Wyden visits Corbett, replaces stolen medals
Oregon Senator answers questions from students, community members.
Oregon U.S. Sen. Ron Wyden fielded a wide range of questions at a town hall meeting in Corbett Thursday, but started off the meeting by leading a solemn presentation, replacing the stolen medals of a fallen Navy Seal from Corbett.
Jeffrey A. Lucas, a Corbett High School graduate, was a Navy Seal killed in Afghanistan in 2005 at the age of 33. The medals of the highly-decorated Lucas were stolen from his mother's Corbett home in September 2015.
Wyden presented Lucas' brother, James, with replacement medals, including two Bronze Stars and a Purple Heart, along with a United States flag that had flown above the U.S. Capitol building.
Representatives from Frontier Communications also gave James Lucas a shadow box frame with additional replacement medals and a special Honor & Remember flag.
Oregon's Patriot Guard Riders, a motorcycle group, lined the gym in their leather gear holding American flags.
There are no words by a Senator or anyone else that can sum up the loss of a loved one, Wyden said to James and the crowd.
Following the presentation, Wyden spent about 90 minutes answering a variety of questions ranging from his position on gun control to defibrillators in public places to altering the Consumer Price Index to be more friendly to seniors to his salary, which is $174,000.
One Corbett student asked what the biggest change has been in the Senate since the Portland Democrat took office in 1996.
The biggest single change there is a great deal more partisanship, he said, making it difficult to get things done for the people.
He joked with the mainly student audience in the high school gym on Thursday, Jan. 7, asking the basketball players to raise their hands. He said his dream in high school was not be a Senator, but to be a professional basketball player.
I was too small, but I made up for that by being really slow, Wyden said, to hearty laughter.
On a more serious note, he told the students that Oregon has the fourth worst high school graduation rate in the country, which drew surprised gasps. He challenged the students to help him improve that by getting on his web page and telling him how they would boost the graduation rate.
We are better than this guys. Oregon is better than this, he said.
Although nobody asked Wyden about it, he also talked about the takeover of the Malheur National Wildlife Refuge by armed anti-government protesters on Saturday, Jan. 2.
In rural Oregon there is a lot of economic hurt right now....I get that, he said, adding he understands there is frustration...that the government doesn't listen. But he said we shouldn't be led off a cliff from outsiders.
Wyden said the Malheur situation needs to be resolved peacefully, the temperature of the situation needs to be lowered and then all parties need to reexamine the government policies surrounding Federal land and other issues.

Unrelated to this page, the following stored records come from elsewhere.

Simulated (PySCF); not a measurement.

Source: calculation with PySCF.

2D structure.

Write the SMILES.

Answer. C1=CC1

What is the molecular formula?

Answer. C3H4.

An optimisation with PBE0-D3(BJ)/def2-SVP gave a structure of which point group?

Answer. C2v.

Two students asked Wyden about gun control. He said he supports the Second Amendment, but also supports common sense restrictions such as not letting people on the terrorist watch list or convicted domestic abusers obtain guns.
Another student asked Wyden if he gets a lot of headaches from his many responsibilities.
He said he'd never been asked that question and admitted that over the years, I've gotten many headaches, but also had lots of wonderful moments moments like this.